Ugo Bardi: Quite likely we’ll have a fast collapse, a “Seneca Cliff”

Excerpts from:

Ugo Bardi. August 28, 2011. The Seneca effect: why decline is faster than growth.

Ugo Bardi. July 15, 2013.The punctuated collapse of the Roman Empire.

Could it be that the Seneca cliff is what we are facing, right now? If that is the case, then we are in trouble. With oil production peaking or set to peak soon, it is hard to think that we are going to see a gentle downward slope of the economy. Rather, we may see a decline so fast that we can only call it “collapse.”  We need to understand what factors might lead us to fall much faster than we have been growing so far.
We can take the Hubbert model [which is a bell curve] as a first step for the description of an economic system based on the exploitation of a non renewable resource. The idea underlying the model is that exploitation starts with the best, highest return resources. Then, depletion slowly forces the industry to move to lower return resources. Profits fall and the capability of the industry to invest in new extraction falls as a consequence. This slows down growth and, eventually, causes production to decline (Bardi et al. 2010). So, it is a very general model that could describe not just regional cases but whole civilizations. Most of the agrarian civilizations of the past were based on a depletable resource, fertile soil.
There are models more sophisticated than the Hubbert model that can tell us more about worldwide trends. One is the “World3” model used for “The Limits to Growth” study, first published in 1972. The model is based on assumptions not unlike those at the basis of the Hubbert model , but it considers the world’s economy as a whole. Here are the results of the “base case” scenario of the 2004 version.

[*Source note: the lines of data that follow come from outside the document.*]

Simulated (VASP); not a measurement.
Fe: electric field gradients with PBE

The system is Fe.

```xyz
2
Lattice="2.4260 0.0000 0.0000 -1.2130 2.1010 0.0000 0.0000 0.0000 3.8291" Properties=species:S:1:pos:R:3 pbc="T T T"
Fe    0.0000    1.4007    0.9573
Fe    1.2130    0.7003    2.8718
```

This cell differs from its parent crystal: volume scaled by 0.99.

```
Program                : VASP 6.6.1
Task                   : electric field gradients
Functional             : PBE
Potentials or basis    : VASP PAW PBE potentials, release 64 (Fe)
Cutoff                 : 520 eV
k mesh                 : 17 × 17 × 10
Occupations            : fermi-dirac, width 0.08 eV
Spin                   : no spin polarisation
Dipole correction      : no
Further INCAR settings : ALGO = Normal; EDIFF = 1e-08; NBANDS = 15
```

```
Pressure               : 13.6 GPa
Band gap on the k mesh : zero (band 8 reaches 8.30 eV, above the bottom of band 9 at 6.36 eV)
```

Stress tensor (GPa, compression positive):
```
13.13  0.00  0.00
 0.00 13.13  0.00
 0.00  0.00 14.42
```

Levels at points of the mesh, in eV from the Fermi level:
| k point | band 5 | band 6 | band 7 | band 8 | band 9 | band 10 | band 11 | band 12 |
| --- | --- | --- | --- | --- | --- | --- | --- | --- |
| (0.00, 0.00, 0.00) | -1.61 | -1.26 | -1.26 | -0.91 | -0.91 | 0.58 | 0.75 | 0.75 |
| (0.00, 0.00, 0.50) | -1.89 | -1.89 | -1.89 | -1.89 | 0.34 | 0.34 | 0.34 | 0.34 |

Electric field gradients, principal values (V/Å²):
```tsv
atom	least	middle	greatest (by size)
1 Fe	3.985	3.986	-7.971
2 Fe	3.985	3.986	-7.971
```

Bardi then explains  of why the Hubbert oil depletion model  doesn’t have a Seneca cliff but the Limits to growth model does.  He says that perhaps what’s missing is pollution and the effects of pollution.  Pollution has a cost: money and resources must be spent to fight it; be it water or air poisoning or effects such as global warming.  The Fukushima disaster is a good example of pollution coming back to bite at the industry that produced it. It could be poisoning of the air or of water. It could be global warming and it could also be wars. Wars are great producers of pollution and a nuclear war would make the Seneca effect take place almost instantly.
Would technological progress save us from the Seneca cliff?  Actually, it could make the cliff steeper!
You might try other ways to modify the model, for instance increasing its complexity by adding more stocks. How about a “bureaucracy” stock that accumulates and then dissipates energy? Well, it will act just as the “pollution” stock; perhaps we might say that bureaucracy is a form of pollution. [When you add complexities like pollution or bureaucracy] the model becomes more similar to Tainter’s model where civilizations decline and collapse because of an increase in complexity that brings more problems than benefits.There are many ways to modify these models and the Seneca effect is not the only possible outcome. But, in general, the Seneca effect is a “robust” feature of this kind of model and it comes up for a variety of assumptions. You ignore the Seneca cliff at your own risk.
I defined as the “Seneca Cliff” the tendency of some systems to collapse after having peaked. Here I start from some considerations about whether the collapse could be smooth or an uneven process that we could define as “punctuated.” I am taking the Roman Empire as an example and showing that it did decline much faster than it grew. But the decline was surely far from smooth.

The idea of an impending collapse of our civilization is already bad enough in itself, but it has this little extra-twist that collapse may be given more speed by what I called the “Seneca Cliff,” from the words of the Roman Philosopher who had noted first that, “Fortune is slow, but ruin is rapid“.

The idea of the fast (or Seneca-like) collapse does not necessarily mean that collapse will be continuous or smooth.

So, collapse may very well be “punctuated: a series of periods of temporary stability, separated by severe crashes. But it may still be much faster than the previous growth had been.  Consider the Roman empire – it grew for about 900 years and collapsed over the next 400.

this image is from Wikipedia.

It shows the size of the Roman military over the Empire’s span of existence. WIth all the uncertainties involved, also this image shows a typical “Seneca” shape for both the Western and the Eastern parts of the Empire. Decline is faster than growth, indeed.